Date & Time: April 7, 2:00 pm IST – 5:30 pm IST
Venue: HYDERABAD INTERNATIONAL CONVENTION CENTRE (HICC)
Room: MR1.04
Date & Time: April 7, 2:00 pm IST – 5:30 pm IST
Venue: HYDERABAD INTERNATIONAL CONVENTION CENTRE (HICC)
Room: MR1.04
Welcome Address: 15 mins (2:00 – 2:15 pm)
Invited Talk by Oriol Nieto on Sound Design with GenAI – 25 mins (2:15 – 2:45 pm) [slides]
Invited Talk by Zhuo Chen on Challenges in Speech and Audio Generation – 25 mins (2:45 – 3:15 pm) [slides]
Invited Talk by Bhuvana Ramabhadran on Multilingual Speech Representations – 25 mins (3:15 – 3:45 pm)

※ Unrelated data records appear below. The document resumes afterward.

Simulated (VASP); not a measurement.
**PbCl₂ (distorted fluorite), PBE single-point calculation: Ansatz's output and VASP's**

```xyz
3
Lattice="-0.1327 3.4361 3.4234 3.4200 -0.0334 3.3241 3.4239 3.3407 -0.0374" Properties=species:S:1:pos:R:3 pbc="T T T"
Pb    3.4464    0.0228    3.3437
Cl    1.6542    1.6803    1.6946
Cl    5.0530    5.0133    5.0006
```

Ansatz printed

Tea Break: 15 mins (3:45 – 4:00 pm)
Poster Session: 90 mins (4:00 – 5:30 pm)
Time: 2:15 – 2:45 pm
Speaker: Oriol Nieto (Adobe Research)
This presentation explores the forefront of generative AI research for sound design at Adobe Research. I will provide an overview of Latent Diffusion Models, which form the foundation of our work, and introduce several recent advancements focused on controllability and multimodality. I will begin with SILA [1], a technique designed to enhance the control of sound effects generated through text prompts. Following this, I will present Sketch2Sound [2], a model that generates sound effects conditioned on both audio recordings and text. Lastly, I will examine MultiFoley [3], a model capable of generating sound effects from both silent videos and text. Throughout the talk, I will showcase a series of examples and demos to illustrate the practical applications and potential of these models, making the case that we are only beginning to unveil a completely new paradigm in how to approach sound design.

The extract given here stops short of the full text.